On the other hand, I have to consider the plight of the red squirrels. While still plentiful in other parts of Europe, the species is seriously endangered in Great Britain. The suffering of these squirrels from squirrel pox must be truly terrible. And I can understand the feelings of English and Scottish residents who have watched the decline of one of their native species. I can't imagine how terrible it would be to watch the eastern gray squirrel, so plentiful in my part of the world, decline and die out.

Please take the poll on this blog. It simply asks the question, do you think the killing of gray squirrels in Scotland is justified, to save the red squirrel population? And please also leave a comment on this post if you want to. This is certainly not the only case in which an invasive species has caused the decline of a native species, and it is an issue that has always troubled me... how far should humans be able to go to manipulate the environment, and is the killing of one species to save another permissible?

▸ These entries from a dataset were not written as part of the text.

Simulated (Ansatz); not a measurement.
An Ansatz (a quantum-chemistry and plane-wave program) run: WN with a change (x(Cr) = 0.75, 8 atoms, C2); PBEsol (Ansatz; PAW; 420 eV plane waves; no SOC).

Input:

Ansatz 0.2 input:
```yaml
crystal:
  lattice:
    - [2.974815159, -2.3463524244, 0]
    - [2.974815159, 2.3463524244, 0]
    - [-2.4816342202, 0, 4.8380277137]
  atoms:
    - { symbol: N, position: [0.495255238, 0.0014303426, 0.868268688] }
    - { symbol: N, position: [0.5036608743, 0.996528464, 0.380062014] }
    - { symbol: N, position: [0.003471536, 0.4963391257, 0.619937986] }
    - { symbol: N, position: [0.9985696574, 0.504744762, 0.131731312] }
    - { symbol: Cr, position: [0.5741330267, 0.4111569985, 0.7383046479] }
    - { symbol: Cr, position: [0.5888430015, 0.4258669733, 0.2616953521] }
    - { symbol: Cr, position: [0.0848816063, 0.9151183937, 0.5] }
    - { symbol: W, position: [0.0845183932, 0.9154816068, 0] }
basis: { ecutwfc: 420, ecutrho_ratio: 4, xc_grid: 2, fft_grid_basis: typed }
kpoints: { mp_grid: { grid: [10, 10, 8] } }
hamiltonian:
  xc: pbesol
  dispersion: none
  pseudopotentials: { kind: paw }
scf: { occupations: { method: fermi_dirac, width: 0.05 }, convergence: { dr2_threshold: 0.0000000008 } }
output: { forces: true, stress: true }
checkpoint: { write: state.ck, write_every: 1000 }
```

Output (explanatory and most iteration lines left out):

  1. This is indeed a tough one, especially because - as you point out - the grays (or the "greys," as they say in the UK) never asked to come there, and it is troublesome to fault animals for doing their best to survive. In this case, their survival is not compatible with the survival of the native reds who are much-beloved. I wish there were easy answers. The ones I am reading about, the so-called "solutions" trouble me as much as they trouble you. We can only hope someone cleverer than the current folks in charge over there, come up with some answers.

  2. Just one more thought. Sadly, I recall writing on this very same subject more than two years ago. (The link is http://greyandred.blogspot.com/2009/06/when-fear-spreads-like-pox.html)
    How unfortunate, how VERY unfortunate, that little has changed and squirrels have been "culled" in the interim.

  3. Thank you, Squirrelmama, for your thoughtful comments, and for the link to your own post on this subject. This really is a question with no easy answers.